Benchmarks
Obligatory disclaimer
The author isn't honestly a believer in benchmarks as a proxy for how fast your code will run. Use these timings only as a heuristic on which to base your judgement and please, please, benchmark your own code. If you find something isn't fast, please file an issue! Thanks :)
These results were produced on October 28, 2019 for the 3D CGA inverse kinematics benchmark provided by gabenchmark (all benchmarks compiled with -O2 -mfma
using GCC 10). Prior to each benchmark, CPU scaling was turned off for consistent results.
For possible explanations to explain both the compile-time and runtime behavior of GAL, please refer to the optimizations section of this page.
Runtime
Library | Commit Hash | Time | Iterations | Iterations/ns (higher is better) | Speedup (higher is better) |
---|---|---|---|---|---|
Versor | 2c5b455 | 1138 ns | 608337 | 535/ns | 1x |
GATL | c47ad5 | 469 ns | 1505207 | 3209/ns | 5.998x |
GAL | e3f49ae | 376 ns | 1873236 | 4982/ns | 9.312x |
This was tested on an Intel i9-9900K. The variable runtime is due to the way google/benchmark works. It will keep running new iterations until the statistical significance of the measurement increases above a predetermined amount. The important metric is the rate in the fourth column. The speedup factor in the final column is computed as the ratio to the throughput of Versor (first row).
Compilation time
The compilation times for the same example are shown below:
Compiler | Library | Compile Time (lower is better) |
---|---|---|
g++ (GCC) 10.0.0 20191012 (experimental) | Versor | 5.50 s |
g++ (GCC) 10.0.0 20191012 (experimental) | GATL | 20.38 s |
g++ (GCC) 10.0.0 20191012 (experimental) | GAL | 12.30 s |
clang++ 9.0.0 | Versor | 3.47 s |
clang++ 9.0.0 | GATL | could not compile1 |
clang++ 9.0.0 | GAL | 7.19 s |
As with the benchmark, CPU scaling was turned off for the test and all compilations were run from a clean build folder. As you can see, GAL doesn't compile the fastest, but does enjoy an edge over GATL due to the availability of constexpr
at the time of authorship to avoid slow-to-compile techniques like SFINAE (std::enable_if
).2 Improving compilation time (or at the very least) not regressing is a constant goal for GAL.
File size
The file size of the compiled test can be a useful indicator of future bloat if used in your library or application. Obviously, you will need to measure this in your own code since the final size may not scale in any predictable way.

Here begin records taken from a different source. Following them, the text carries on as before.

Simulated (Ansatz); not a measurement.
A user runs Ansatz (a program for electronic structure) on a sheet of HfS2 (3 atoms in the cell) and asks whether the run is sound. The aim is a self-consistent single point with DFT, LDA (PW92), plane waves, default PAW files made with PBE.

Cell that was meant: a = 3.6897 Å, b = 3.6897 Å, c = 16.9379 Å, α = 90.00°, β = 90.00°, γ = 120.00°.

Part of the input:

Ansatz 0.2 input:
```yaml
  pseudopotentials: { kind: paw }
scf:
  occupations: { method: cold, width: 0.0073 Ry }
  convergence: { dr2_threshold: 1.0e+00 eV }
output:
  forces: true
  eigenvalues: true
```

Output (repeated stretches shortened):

The sizes of various segments (.strtab
, .text
, and .symtab
) are included as an indication of what bloat may be attributed to. Smaller sections are omitted for brevity. Also, note that the raw sizes are obviously more important than the percentages. Statistics were taken by using the google/bloaty ELF parser.
The file sizes below include the benchmarking code, so your file savings may be even more dramatic (just remember that no guarantees can be made).
Library | File size (lower is better) | Percent reduction (higher is better) | .strtab |
.text |
.symtab |
---|---|---|---|---|---|
Versor | 282.7 kB | 0% | 92.2 kB (32.6%) | 157 kB (55.8%) | 7.88 kB (2.8%) |
GATL | 72.2 kB | 74.461% | 42.2 kB (58.5%) | 12.9 kB (17.8%) | 3.52 kB (4.9%) |
GAL | 26.5 kB | 90.626% | 1.85 kB (7.0%) | 9.9 kB (37.4%) | 2.18 kB (8.2%) |
GAL tries very hard not to include headers unnecessarily which has an impact both on compile times and executable bloat.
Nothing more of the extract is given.